Activists Cry Censorship in Fight Over Ad
A group of Bay Area activists will go to court today to try to force media giant Clear Channel Communications to post its antiwar ad on a billboard in New York’s Times Square after the company, which rejected an earlier design, said it had to be approved by the hotel where the billboard was located.
Clear Channel has faced criticism for its ties to the Bush administration and is being accused of censorship by the activists of the group, Project Billboard, a claim that Clear Channel denies.
Project Billboard intended for the ad -- which says, “Democracy is best taught by example, not by war” -- to be run in time for next month’s Republican National Convention.
It was originally illustrated with a graphic of a red, white and blue time bomb. Designers replaced that with a dove when some Clear Channel executives said the bomb design and reference to war were not appropriate for a post-Sept. 11 New York.
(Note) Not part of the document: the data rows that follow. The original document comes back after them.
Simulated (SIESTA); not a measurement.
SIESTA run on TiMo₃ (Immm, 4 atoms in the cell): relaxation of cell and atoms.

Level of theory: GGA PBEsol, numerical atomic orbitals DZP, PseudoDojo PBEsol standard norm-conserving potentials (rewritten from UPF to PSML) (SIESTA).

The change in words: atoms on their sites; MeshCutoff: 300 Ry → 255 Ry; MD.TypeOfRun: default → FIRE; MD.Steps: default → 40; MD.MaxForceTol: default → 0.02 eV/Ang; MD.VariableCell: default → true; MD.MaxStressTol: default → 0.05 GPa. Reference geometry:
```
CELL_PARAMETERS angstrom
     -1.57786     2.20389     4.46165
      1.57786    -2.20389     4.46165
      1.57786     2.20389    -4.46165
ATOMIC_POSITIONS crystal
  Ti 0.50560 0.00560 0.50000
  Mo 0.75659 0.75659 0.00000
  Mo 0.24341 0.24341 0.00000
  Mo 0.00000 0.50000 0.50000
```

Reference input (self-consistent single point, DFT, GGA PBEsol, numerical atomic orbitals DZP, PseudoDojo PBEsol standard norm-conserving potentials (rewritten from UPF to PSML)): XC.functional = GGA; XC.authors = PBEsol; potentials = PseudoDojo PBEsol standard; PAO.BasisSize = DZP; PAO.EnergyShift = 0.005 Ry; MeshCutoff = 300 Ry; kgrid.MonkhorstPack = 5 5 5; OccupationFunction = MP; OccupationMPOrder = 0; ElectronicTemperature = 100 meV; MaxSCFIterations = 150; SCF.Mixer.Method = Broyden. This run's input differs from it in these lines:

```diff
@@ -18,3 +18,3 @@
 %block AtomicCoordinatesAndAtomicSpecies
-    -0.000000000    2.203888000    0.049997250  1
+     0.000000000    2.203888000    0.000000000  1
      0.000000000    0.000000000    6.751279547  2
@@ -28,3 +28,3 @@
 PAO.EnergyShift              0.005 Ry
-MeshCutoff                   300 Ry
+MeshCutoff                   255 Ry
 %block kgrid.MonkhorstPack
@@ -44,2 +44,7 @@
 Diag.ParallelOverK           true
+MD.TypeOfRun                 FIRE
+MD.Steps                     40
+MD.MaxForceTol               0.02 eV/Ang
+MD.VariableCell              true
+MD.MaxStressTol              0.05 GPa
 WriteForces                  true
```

Paul Meyer, chief executive of Clear Channel Outdoor, said Monday that his corporation had no objection to the dove version of the ad but that it had to be approved by the New York Marriott Marquis, where the billboard was located.
“The same message with a dove image, not a bomb, is fine,” Meyer said. “We have no objection to the text. We have absolutely no political agenda. Our agenda is a profit agenda.
“I’m disappointed that they would decide to resort to the courts when we’ve agreed to the copy, subject to Marriott approval.”
Deborah Rappaport, spokeswoman for Project Billboard, said she believed Clear Channel was engaging in censorship. She linked its reception of the billboard ad with the company’s decision -- citing decency issues -- to drop popular shock jock Howard Stern, a critic of President Bush, and the move by some Clear Channel stations last year to pull what was then the nation’s top country act, the Dixie Chicks, from their playlists after member Natalie Maines said she was “ashamed” that Bush was a fellow Texan.
“It seems to me to be pretty clear that there is a clear line to be drawn from the Dixie Chicks to Howard Stern right to our doorstep,” said Rappaport.
“They seem to think they can suppress free speech, and we believe that is not appropriate or true,” she said. She added that she could not speculate on Clear Channel’s motives, but “they have a friendship with the Bushes and they’ve given a lot of money to the Bush campaign and other Republican campaigns.”
Bush has long-standing links to Texas Rangers owner Tom Hicks, a top Clear Channel executive, and Clear Channel executives have donated hundreds of thousands of dollars to Republican causes.
Rappaport said Project Billboard includes California chef Alice Waters; Laurene Powell, a philanthropist and education expert who is married to Apple Computer’s Steve Jobs; and documentary film producer Liu Baifang .
The group, Rappaport said, signed a contract with Clear Channel Spectacolor, a division of Clear Channel Outdoor, in December for an ad that was to run Aug. 2 through Nov. 2, and paid the $368,000 fee in May. She said the ad was to be the first of several intended to promote public debate on such issues as the war in Iraq, public education, the environment and dependence on overseas oil.
“This is a crucial time in the social and political history of this country,” Rappaport said. “And the basis of democracy, going back to the founding mothers and fathers, is to have a free and open public debate on the crucial issues facing this country.”
On Monday, Project Billboard’s attorney, Doug Curtis, filed a request in a New York federal court for a preliminary injunction to require Clear Channel Spectacolor to comply with the contract. Curtis said a hearing would take place today.
“Clear Channel didn’t say anything about all these other conditions,” said Curtis. “It really leaves Project Billboard high and dry. It’s a breach-of-contract case with clear free-speech implications.”
Kathleen Duffy, spokeswoman for the Marriott Marquis, said the hotel had originally understood that the billboard would be used for an ad urging people to vote. She said the hotel was surprised by the submission of an antiwar message illustrated by a bomb. “We felt the ad was political in nature and inappropriate,” Duffy said.
She said no decision had been reached on the dove replacement. She added that the hotel reserved the right to turn down “anything that has overt sexual content or is political” and that it had rejected or demanded modifications to past ads with sexual content. “We have not had a political ad presented before,” Duffy said.
Project Billboard spokesman Howard Wolfson said the Clear Channel Spectacolor contract did not mention that the hotel would have veto power.
“There are a lot of ads in Times Square that I might find objectionable and my wife might find objectionable, but that’s the nature of democracy,” said Wolfson, a communications strategist who was Hillary Rodham Clinton’s press secretary for her Democratic Senate campaign in New York and who recently worked briefly for the presidential campaign of the Democrats’ presumptive nominee, Sen. John F. Kerry of Massachusetts.
“When you have a corporation with very clear ties to the Bush administration making decisions on free speech, it’s a problem,” Wolfson said.